The telecom giant reports a third-quarter dip in revenue of around a billion dollars compared with a year ago, but manages to post income roughly in line with analysts' expectations.

AT&T saw third-quarter revenue slip about a billion dollars from a year ago, but managed to post income roughly in line with analysts' expectations, with broadband and data businesses offsetting declines in its long-distance business.

The company on Tuesday reported revenue of $12 billion, down 8.3 percent from a year ago. Net income for the quarter was $207 million, or 5 cents per share, for the three months ended Sept. 30. Excluding one-time events, the company posted a net profit of 6 cents per share, a penny higher than analysts were expecting, according to a survey conducted by First Call.

The company's financial results underwent a number of adjustments, most related to Excite@Home, the high-speed cable Internet company that went bankrupt in 2001, sparking a major legal battle.

The broadband business did reasonably well in the third quarter, with revenue up 8.2 percent on a pro forma basis to $2.5 billion. Revenue growth was mainly driven by advanced services such as high-speed data and digital video.

Earnings before interest, taxes, depreciation and amortization (EBITDA) for that business was $569 million, or $676 million excluding Comcast-related merger costs. The company maintained its previously issued outlook for full-year revenue growth in the low double digits and for 2002 EBITDA of between $2.4 billion and $2.5 billion.

AT&T expects to complete its spinoff of AT&T Broadband and that division's merger with Comcast this quarter. After the merger, AT&T's main business will consist of its phone and data services.

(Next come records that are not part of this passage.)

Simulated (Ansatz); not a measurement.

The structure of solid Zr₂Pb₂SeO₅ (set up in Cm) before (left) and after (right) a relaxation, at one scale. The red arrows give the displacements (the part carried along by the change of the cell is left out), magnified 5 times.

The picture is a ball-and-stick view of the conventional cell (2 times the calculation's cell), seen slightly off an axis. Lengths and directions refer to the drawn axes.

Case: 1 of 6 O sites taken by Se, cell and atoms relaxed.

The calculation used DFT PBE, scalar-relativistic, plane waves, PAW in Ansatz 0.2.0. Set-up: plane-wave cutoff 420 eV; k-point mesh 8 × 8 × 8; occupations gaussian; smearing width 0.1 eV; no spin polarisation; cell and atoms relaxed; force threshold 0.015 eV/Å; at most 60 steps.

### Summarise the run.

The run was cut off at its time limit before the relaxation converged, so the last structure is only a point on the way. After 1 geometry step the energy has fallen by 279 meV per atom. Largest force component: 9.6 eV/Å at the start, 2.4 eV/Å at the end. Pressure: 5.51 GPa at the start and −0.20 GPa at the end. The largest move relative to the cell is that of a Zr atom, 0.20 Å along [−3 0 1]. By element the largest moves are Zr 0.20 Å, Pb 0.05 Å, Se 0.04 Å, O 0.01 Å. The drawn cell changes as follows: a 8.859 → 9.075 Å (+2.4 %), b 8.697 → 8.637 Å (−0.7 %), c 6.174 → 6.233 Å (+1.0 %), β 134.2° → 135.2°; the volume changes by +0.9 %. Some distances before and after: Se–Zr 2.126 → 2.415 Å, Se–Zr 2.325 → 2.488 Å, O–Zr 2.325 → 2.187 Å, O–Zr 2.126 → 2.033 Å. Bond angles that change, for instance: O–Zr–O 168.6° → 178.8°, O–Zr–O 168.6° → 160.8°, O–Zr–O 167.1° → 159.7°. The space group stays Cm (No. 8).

The phone and data business did not do as well. Revenue for the business division slipped 1.6 percent from a year ago to $6.7 billion, while the consumer business plunged 25.9 percent to $2.8 billion. The company pointed to increased competition and to a growing trend of consumers replacing their regular phone service with wireless and Internet services for the decline in the consumer business.

On a conference call, Armstrong, who will be retiring as CEO of AT&T and who will join Comcast as chairman following the merger, bade farewell to the analyst community. He also took a few potshots at some of his competitors who have been undergoing scrutiny of their accounting policies, saying that "the playing field was not level."